Northern Marianas Cooperating With Feds in Lobbying Probe

The governor of a tiny U.S. commonwealth in the Pacific said Thursday he is cooperating with the U.S. Justice Department's corruption investigation around jailed Republican lobbyist Jack Abramoff.

The Commonwealth of the Northern Marianas Islands also is still trying to retrieve some of the millions it paid Abramoff's firms, said Gov. Benigno R. Fitial.

Fitial referred questions about the Justice Department's inquiry to his Los Angeles attorney, Tom Pollack, who didn't immediately return calls for comment.

But Fitial, a one-time Abramoff ally who in past years pushed to extend Abramoff's contract to represent the Marianas, refused to distance himself from the disgraced lobbyist.

"When I have a friend, that friend always remains a friend," said Fitial, who became House speaker of the Marianas in 2000 after intervention from two former aides to former U.S. House Majority Leader Tom DeLay. After becoming speaker, Fitial pushed for Abramoff's contract to continue.

Abramoff, once a powerful behind the scenes figure in Washington, is cooperating with the government's wide-ranging influence-peddling investigation after pleading guilty last year to conspiracy and other charges and admitting to bilking his clients. The investigation already has netted guilty pleas from a dozen Bush administration and congressional aides and others and one former congressman, ex-Republican Rep. Bob Ney.

The scandals were a factor in helping Democrats win control of Congress from the Republicans in last November's elections.

One current member of Congress, Republican John Doolittle is a focus of the investigation. He was another Fitial ally, endorsing him for governor and pushing federal funding on his behalf.

"Doolittle, he's also a friend," said Fitial.

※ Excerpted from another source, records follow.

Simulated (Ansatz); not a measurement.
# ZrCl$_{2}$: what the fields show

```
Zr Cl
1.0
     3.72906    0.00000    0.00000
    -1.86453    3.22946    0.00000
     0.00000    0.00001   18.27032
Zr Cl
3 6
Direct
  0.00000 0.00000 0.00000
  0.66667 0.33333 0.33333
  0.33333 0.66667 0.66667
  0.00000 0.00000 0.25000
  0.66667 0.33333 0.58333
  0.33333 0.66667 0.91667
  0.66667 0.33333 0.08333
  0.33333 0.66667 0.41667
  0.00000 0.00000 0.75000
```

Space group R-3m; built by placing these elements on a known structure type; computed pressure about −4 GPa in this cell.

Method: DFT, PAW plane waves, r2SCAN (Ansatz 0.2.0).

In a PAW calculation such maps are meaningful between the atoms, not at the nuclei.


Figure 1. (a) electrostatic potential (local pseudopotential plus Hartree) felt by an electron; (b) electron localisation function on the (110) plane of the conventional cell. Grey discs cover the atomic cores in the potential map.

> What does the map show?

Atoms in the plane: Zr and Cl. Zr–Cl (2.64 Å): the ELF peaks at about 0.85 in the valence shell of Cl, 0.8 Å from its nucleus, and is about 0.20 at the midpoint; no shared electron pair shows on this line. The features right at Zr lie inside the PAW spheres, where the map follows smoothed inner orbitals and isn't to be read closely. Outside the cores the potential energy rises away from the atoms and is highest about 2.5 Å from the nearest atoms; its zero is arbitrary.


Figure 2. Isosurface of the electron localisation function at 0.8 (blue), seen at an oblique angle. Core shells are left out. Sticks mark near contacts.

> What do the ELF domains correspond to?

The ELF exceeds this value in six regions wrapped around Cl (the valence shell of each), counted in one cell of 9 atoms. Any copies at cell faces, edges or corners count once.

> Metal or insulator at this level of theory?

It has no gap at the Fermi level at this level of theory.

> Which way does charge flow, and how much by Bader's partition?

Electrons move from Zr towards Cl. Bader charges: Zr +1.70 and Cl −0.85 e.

Fitial spoke to reporters after testifying against a Senate bill that would impose U.S. immigration laws on the Commonwealth of the Northern Mariana Islands, a chain of 14 islands just north of Guam in the Pacific. A similar bill passed the Senate in 2000 but Abramoff helped block it from advancing in the House.

"He did what he is paid to do and that is to prevent federal takeover of immigration in the CNMI," said Fitial.

With Abramoff behind bars, the bill looks like it has a chance of becoming law. A House version was introduced Thursday.